Warner Bros. Discovery reportedly aims to announce its future plans by Christmas; Formula One executives discuss the Apple streaming deal; and Sinclair CEO Chris Ripley outlines antitrust concerns in the Disney-YouTube TV dispute. Plus news on Paramount and Professional Bull Riders, FanDuel Sports Network, Kris Budden and NBA regional simulcasts.
Warner Bros. Discovery reportedly aims to announce future plans by Christmas
Warner Bros. Discovery plans to announce its future intentions by Christmas, with those options including a potential sale of all or part of the company, Alex Sherman of CNBC reported Wednesday. WBD received “unsolicited interest from multiple parties” for both the entire company and the post-spin Warner Bros. that will contain streaming and studio assets. Should the spin transaction take place, Discovery Global would hold an Upfront in May that would also reportedly include Warner Bros. under an advertising deal.

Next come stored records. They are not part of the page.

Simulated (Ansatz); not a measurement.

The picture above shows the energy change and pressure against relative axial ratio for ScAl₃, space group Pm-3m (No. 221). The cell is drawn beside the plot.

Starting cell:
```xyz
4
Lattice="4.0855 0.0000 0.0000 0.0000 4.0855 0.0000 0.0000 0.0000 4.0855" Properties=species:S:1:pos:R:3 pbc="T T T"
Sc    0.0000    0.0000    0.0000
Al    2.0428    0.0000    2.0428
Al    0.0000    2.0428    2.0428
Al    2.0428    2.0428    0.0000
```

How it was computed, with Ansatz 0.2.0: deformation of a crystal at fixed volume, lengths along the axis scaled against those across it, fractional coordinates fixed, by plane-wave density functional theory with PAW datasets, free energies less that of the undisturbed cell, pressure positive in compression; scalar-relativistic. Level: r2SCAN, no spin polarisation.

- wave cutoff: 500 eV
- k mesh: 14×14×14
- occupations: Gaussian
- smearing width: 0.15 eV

Paramount is said to have made a bid of $23.50/share to acquire the entirety of WBD, something it believes to be “in the best interest of shareholders.” The media conglomerate has reportedly sent several letters to WBD explaining the offer, which David Faber of CNBC reported contained 80% cash and 20% equity.
Sherman added that WBD asked Paramount to sign a non-disclosure agreement preventing it from presenting an offer directly to shareholders in a hostile bid. In return, Paramount would gain access to some data. Paramount has yet to sign the NDA in order to keep its options open, according to a person cited in the report.
Comcast and Netflix have reportedly been interested in acquiring the future Warner Bros. studio and streaming business, which is not expected to contain the majority of existing WBD debt. Discovery Global is going to hold a 20% stake in the business, something that future CEO Gunnar Wiedenfels said the company could consider selling before the spin transaction is complete.
Chang discusses F1, Apple deal
As Formula One prepares to leave linear television in a new five-year media rights deal with Apple next year, the president of its parent company said Wednesday that it is “antiquated” to define reach in the context of traditional television broadcast windows. Liberty Media president/CEO Derek Chang said in an earnings call that the traditional definition of reach fails to account for the ways a company like Apple “can touch many, many different demographics in many different ways.”
Chang also discussed the long-term length of the five-year contract and the “years of investment” that Apple could bring to the table. Chang: “When you’re thinking about a company like Apple and the way that they invest behind a product, it’s not like the product in the fifth year is going to look much different, I guarantee you, than what you see in the first year. … I think we’ll see the fruits of this over the next several years.”
Formula One president/CEO Stefano Domenicali said the company believes that the “minor” risks of the deal pale in comparison to the “huge” opportunities, specifically noting that Apple has a reputation for being “very progressive in proposing new things” that will help to make the sport more relevant.
Domenicali and Chang also discussed whether the Apple deal, which covers only the United States, could extend into other global markets, saying that the company will continue to take a market-by-market approach rather than strike a single global deal for its rights.
Ripley: Impact of Disney, YouTube TV dispute on local broadcasters is antitrust issue
Sinclair Broadcast Group CEO Chris Ripley told investors on a quarterly earnings call Wednesday that the ongoing impasse between Disney and YouTube TV represents an antitrust issue for local station owners. All ABC affiliates, including the 40 that are owned by Sinclair, are currently blacked out on YouTube TV.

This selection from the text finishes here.